A Brazilian court has ordered 17 employees from two American companies, the oil giant Chevron and the rig operator Transocean, to surrender their passports, barring them from leaving Brazil as authorities prepare to file criminal charges in days in connection with an offshore oil spill involving the companies.

The ruling by Judge Vlamir Costa Magalhães, issued late Friday night, adds to Chevron’s woes in Brazil, which began last November when oil was found to be leaking from an offshore field controlled by Chevron. Prosecutors have already filed a civil lawsuit seeking damages of 20 billion reais, or about $11.2 billion, from the company.

Brazil’s Navy and Chevron said Friday that they had detected a new oil sheen from the field where the earlier spill occurred.

Chevron’s legal battle here points to the risk involved in Brazil’s plans to tap its huge offshore oil fields. If Brazil meets its ambitious production targets, by the 2020s, it could join the largest oil producers, with output rivaling or surpassing traditional oil powers like Iran and Venezuela.

But achieving those goals requires companies to drill in immensely challenging offshore conditions. Pointing to the example of BP’s 2010 oil spill in the Gulf of Mexico, environmental officials here say that stiff penalties are needed against Chevron to press it and other companies to adopt strict procedures for preventing and dealing with spills.
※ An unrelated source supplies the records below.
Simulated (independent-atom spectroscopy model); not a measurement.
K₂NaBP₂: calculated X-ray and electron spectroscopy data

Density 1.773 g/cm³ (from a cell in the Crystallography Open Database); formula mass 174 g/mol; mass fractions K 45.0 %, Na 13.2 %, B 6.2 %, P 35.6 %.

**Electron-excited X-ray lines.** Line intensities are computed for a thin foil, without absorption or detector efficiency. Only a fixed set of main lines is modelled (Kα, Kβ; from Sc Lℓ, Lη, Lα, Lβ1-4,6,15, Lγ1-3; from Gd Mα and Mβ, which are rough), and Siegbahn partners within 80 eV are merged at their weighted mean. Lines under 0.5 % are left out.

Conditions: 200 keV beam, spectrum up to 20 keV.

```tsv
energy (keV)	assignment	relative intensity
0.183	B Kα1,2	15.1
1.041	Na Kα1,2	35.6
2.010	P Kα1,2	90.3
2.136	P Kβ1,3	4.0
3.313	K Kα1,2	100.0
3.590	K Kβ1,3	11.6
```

Chevron, the foreign oil company with the largest operations in Brazil, has argued that the country’s response to the November spill, which was a tiny fraction of the size of the 2010 BP spill, was an “overreaction.”

“I’ve never seen a spill this small with this size of reaction,” Ali Moshiri, who is in charge of Chevron’s Latin America operations, told The Wall Street Journal in late 2011.

Such comments did not seem to sit well in Brazil. Authorities accused Chevron of lying about the scope of the November spill. And the news media criticized George Buck, the head of Chevron’s Brazil operations, after he and Mr. Moshiri were summoned to Brazil’s Congress to discuss the spill, questioning why Mr. Buck relied on a translator instead of speaking Portuguese.

Now Mr. Buck, an American, is barred from leaving Brazil, and a lengthy legal battle awaits him and other employees at Chevron and Transocean.

Judge Magalhães issued his ruling prohibiting the departure of the 17 Chevron and Transocean employees at the request of a federal prosecutor. “There is no doubt the exit of these people from the country, at this moment, would generate considerable risk to the investigation,” the judge said.

Prosecutors said the criminal charges in connection with environmental crimes could result in prison terms of 20 years for each defendant.

Kurt Glaubitz, a Chevron spokesman, said in a statement that “any legal decision will be abided by the company and its employees.”

“We will defend the company and its employees,” he said. Mr. Moshiri, the top Chevron executive for the region, was not available for comment.

Guy Cantwell, a spokesman for Transocean, the operator of the rig at the offshore field controlled by Chevron, declined to comment.

As Chevron and Transocean prepared to respond to the possible criminal charges over the spill, prosecutors said the companies may also face charges related to the seepage found Friday in the field, called Frade. It resulted in a sheen extending over one kilometer, or five-eighths of a mile.

Chevron said it had halted output at Frade, which has the capacity to produce 80,000 barrels a day, while the company captures the oil in containment devices. According to estimates provided by Chevron, the seepage released much smaller amounts of oil than the 3,000 barrels that leaked from sea-floor cracks at the field last November.

Nevertheless, the latest seepage points to the technical difficulties of producing oil in Brazilian waters. Big oil reserves lie under about four miles of sea, rock and salt deposits. In 2011 alone, Petrobras, the state-controlled oil company that dominates Brazil’s energy industry, had 66 leaks of oil in its operations, releasing 234,000 liters of oil, according to a report by the newspaper Folha de São Paulo.

“We cannot allow one leak, no matter how small,” said Maria das Graças Foster, Petrobras’s chief executive, in an interview here this month. Ms. Foster said she had created a working group in her office that will report to her directly about leaks or spills of any volume. “We are working to have zero leaks, none at all.”

The scrutiny over offshore oil leakages and Chevron’s handling of its November spill is also unfolding alongside other politicized debates.

Brazil remains more open to foreign oil companies than some oil-producing countries like Mexico or Saudi Arabia, and Chevron and other international oil companies have gained a foothold here. But Brazil has also asserted greater state control over its oil industry by ensuring that Petrobras oversees and gets a dominant role in new exploration areas.

Elected officials throughout Brazil are also engaged in a contentious discussion over the distribution of oil royalties. As Brazil increases its production, the state of Rio de Janeiro, where the bulk of the nation’s energy industry is based, is trying to maintain a big share of the royalties.

Rio stands to lose billions in revenue if the royalties are more equally distributed among Brazil’s 26 states.

“This accident is proof that producing states should receive a bigger share of the royalties,” Sergio Cabral, Rio’s governor, recently said of the Chevron spill, arguing that part of the royalties would be used for spill prevention and cleanup efforts.